One thing you need for RC vehicles are rubber tyres. Plastic ones just don’t cut in terms of grip, traction and realism in general.

There are some DIY options of doing it:

  1. 3D print tyres in flexible resin. That resin is not flexible enough though, and surface hardness is too far from ideal tyre rubber (60-70A vs 20-30A hardness).

  2. Cast silicone into 3D-printed resin mold. Silicone needs to be colored black and of particular hardness.

  3. Case polyurethane rubber into silicone mold made from 3D-printed resin tyre. Silicone can be whatever suitable, polyurethane needs to be colored and of particular hardness.

Liquid silicone comes as a 2 component mix and can be of 2 types: tin-cured and platinum-cured.

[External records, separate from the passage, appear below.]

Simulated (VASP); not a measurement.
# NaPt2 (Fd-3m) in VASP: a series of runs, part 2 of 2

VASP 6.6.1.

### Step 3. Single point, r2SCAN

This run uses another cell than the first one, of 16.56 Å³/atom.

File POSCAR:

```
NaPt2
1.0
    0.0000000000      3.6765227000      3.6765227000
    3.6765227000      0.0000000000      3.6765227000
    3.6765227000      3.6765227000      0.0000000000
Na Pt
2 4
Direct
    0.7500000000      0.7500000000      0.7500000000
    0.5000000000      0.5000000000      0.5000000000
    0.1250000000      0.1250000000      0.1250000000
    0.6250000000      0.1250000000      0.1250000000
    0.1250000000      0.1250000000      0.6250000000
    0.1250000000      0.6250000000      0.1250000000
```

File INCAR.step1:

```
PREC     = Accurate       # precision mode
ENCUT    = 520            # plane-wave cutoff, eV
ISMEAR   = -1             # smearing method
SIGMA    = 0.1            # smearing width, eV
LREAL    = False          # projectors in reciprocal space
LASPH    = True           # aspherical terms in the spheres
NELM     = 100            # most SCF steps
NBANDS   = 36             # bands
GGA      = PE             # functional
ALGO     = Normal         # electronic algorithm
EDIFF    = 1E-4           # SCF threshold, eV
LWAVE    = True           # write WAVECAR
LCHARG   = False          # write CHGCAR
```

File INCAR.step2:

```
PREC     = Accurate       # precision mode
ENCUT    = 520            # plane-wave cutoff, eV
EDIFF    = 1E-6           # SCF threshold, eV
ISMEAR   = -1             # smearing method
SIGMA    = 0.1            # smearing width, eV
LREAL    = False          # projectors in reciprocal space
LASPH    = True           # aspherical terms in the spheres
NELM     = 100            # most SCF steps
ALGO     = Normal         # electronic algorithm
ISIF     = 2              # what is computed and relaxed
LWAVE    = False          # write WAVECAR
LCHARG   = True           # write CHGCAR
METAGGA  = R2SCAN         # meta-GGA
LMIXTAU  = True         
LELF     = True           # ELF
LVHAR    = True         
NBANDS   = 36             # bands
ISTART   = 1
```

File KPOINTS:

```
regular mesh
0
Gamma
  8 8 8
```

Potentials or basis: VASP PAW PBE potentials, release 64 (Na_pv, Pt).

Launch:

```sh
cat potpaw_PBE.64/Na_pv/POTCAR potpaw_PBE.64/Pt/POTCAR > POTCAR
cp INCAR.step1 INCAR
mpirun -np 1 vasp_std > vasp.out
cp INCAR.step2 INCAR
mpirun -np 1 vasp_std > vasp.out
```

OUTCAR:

  • Platinum cured silicone is usually mixed in 1:1 ratio, is white-ish, does not shrinkage that much, and prevalent on AliExpress. The biggest downside bordering on deal-breaker is that a huge variety of substances inhibit platinum silicone curing, and those include photopolymer resin photoinitiator (which is phosphor-based). Inhibited, or poisoned, silicone will never cure and will remain gooey forever. It also changes its sticking properties and is very hard to remove (while cured silicone will not stick to anything except itself).

  • Tin-cured silicone is close to 10:1 ratio, worse shrinkage and durability, but does not get inhibited nearly as much. So it should be the preferred option when dealing with resin printed parts that don’t get abused a lot. The downside is that there are zero offers of it on AliExpress and Amazon.

I bought a small amount of platinum-cured silicone from Aliexpress, and made several failed attempts at casting resin-printed parts.

Failed attempts

There are advices on the Internet (see below) of removing the residue photoinitiator from the 3D print, they consist of: curing the part in water, leaving the part in water for a long time, heat-treating the part, washing the part thoroughly.

Also there are some photopolymer resins that have different photoinitiator (Sirayatech Fast Smokey Black and Sirayatech Fast Navy Grey, to name some), which I plan to try in the future.

Further reading: https://blog.honzamrazek.cz/2022/07/preventing-platinum-cure-silicone-cure-inhibition-in-resin-printed-molds/ - an article from a very experienced person about curing inhibition and ideas to combat it.

P.S. I am regularly surprised at how small the details can go on a resin-printed part. Here is a numeric designation on a tyre that is ~12mm large. Before, I didn’t make the details smaller than 0.15mm, but here some parts of text are smaller. There seems to some over-exposure though. And photo of the wheel rim just because it looks good.